Solving Integration by Parts Problem

[squarks]

Hi. I'm trying to do a simple integration, but I cannot seem to get it. Please help!

Homework Statement

\int\frac{xdx}{\left(x-a\right)^2}

Homework Equations

I'm simply using integration by part using:
\int udv = uv - \int vdu
with:
u=x \rightarrow du=dx
dv=\frac{dx}{\left(x-a\right)^2} \rightarrow v=-\frac{1}{\left(x-a\right)}

The Attempt at a Solution

Just working it out:
\int\frac{xdx}{\left(x-a\right)^2}=-\frac{x}{\left(x-a\right)}+\int\frac{dx}{x-a}
=-\frac{x}{\left(x-a\right)}+ln\left(x-a\right)

but the right answer according to integrator (Mathematica, Maple) is:
\int\frac{xdx}{\left(x-a\right)^2}=-\frac{a}{\left(x-a\right)}+ln\left(x-a\right)

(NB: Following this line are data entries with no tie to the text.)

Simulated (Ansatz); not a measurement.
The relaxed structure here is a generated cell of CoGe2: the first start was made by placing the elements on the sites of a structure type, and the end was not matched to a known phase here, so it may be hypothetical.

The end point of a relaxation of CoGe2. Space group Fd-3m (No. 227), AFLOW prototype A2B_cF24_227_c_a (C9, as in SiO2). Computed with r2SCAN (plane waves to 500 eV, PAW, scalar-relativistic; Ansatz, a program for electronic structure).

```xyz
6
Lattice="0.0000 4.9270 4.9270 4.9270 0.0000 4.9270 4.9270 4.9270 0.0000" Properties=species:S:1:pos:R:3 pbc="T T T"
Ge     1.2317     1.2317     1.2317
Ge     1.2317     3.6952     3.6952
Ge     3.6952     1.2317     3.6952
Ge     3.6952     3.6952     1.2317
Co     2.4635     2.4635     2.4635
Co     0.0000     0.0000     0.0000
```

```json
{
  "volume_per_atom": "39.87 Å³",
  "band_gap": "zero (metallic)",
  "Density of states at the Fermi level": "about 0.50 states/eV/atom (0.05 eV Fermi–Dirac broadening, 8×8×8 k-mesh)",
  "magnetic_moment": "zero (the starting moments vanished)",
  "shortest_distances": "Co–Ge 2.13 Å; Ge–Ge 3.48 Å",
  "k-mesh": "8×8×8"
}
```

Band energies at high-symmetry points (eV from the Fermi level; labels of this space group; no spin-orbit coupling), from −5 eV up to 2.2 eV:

I'm missing some very small detail here...

 

[Mark44]

Hi. I'm trying to do a simple integration, but I cannot seem to get it. Please help!

Homework Statement

\int\frac{xdx}{\left(x-a\right)^2}

Homework Equations

I'm simply using integration by part using:
\int udv = uv - \int vdu
with:
u=x \rightarrow du=dx
dv=\frac{dx}{\left(x-a\right)^2} \rightarrow v=-\frac{1}{\left(x-a\right)}

The Attempt at a Solution

Just working it out:
\int\frac{xdx}{\left(x-a\right)^2}=-\frac{x}{\left(x-a\right)}+\int\frac{dx}{x-a}
=-\frac{x}{\left(x-a\right)}+ln\left(x-a\right)

Your answer works for me, but you need the constant of integration and the log expression should be an absolute value. IOW, like this:
-\frac{x}{(x-a)}+ln|x-a| + C

If you take the derivative of the above, you get the original integrand.

but the right answer according to integrator (Mathematica, Maple) is:
\int\frac{xdx}{\left(x-a\right)^2}=-\frac{a}{\left(x-a\right)}+ln\left(x-a\right)

I'm missing some very small detail here...

 

[squarks]

Hmm... Ok... I'm actually evaluating this within limits (from 0 to a constant b), but I was worried about the difference in the first term in the final result ("x" in my results and "a" in Mathematica/Maple).

I know not to trust Mathematica/Maple but it's rare that they both give me same erroneous outputs. Could someone else confirm that I did this right? Thanks!

 

[HallsofIvy]

Instead of using integration by parts, let u= x- a. Then x= u+ a so
\int \frac{x}{(x- a)^2} dx= \int\frac{u+ a}{u^2}du= \int \frac{1}{u}du+ \int au^{-1}du
= ln|u|- au^{-1}+ C= ln|x- a|- \frac{a}{x- a}+ C

 

[dextercioby]

Hmmmm

\int \frac{x}{(x-a)^2} \, dx = \int \frac{x-a+a}{(x-a)^2} \, dx = \int \frac{dx}{x-a} + a\int \frac{d(x-a)}{(x-a)^2} = \ln|x-a| - \frac{a}{x-a} + C

 

[dextercioby]

Well, the mystery is solved, because

-\frac{x}{x-a} = - \frac{x-a}{x-a} - \frac{a}{x-a}

-\frac{x}{x-a} = -1 -\frac{a}{x-a}

so that both the LHS and the RHS have the same derivative.

 

[squarks]

Well thanks HallsofIvy and dextercioby. So afterall Maple and Mathematica are right.

So what did I do wrong exactly in my steps using integration by parts? It should still give the same answer regardless of how it got there...

 

[Dick]

Well thanks HallsofIvy and dextercioby. So afterall Maple and Mathematica are right.

So what did I do wrong exactly in my steps using integration by parts? It should still give the same answer regardless of how it got there...

You didn't do anything wrong. Like dextercioby pointed out, the -x/(x-a) in your answer is the same as -1-a/(x-a). That differs from your answer by a constant. Add the "+C" and absorb the -1 into that.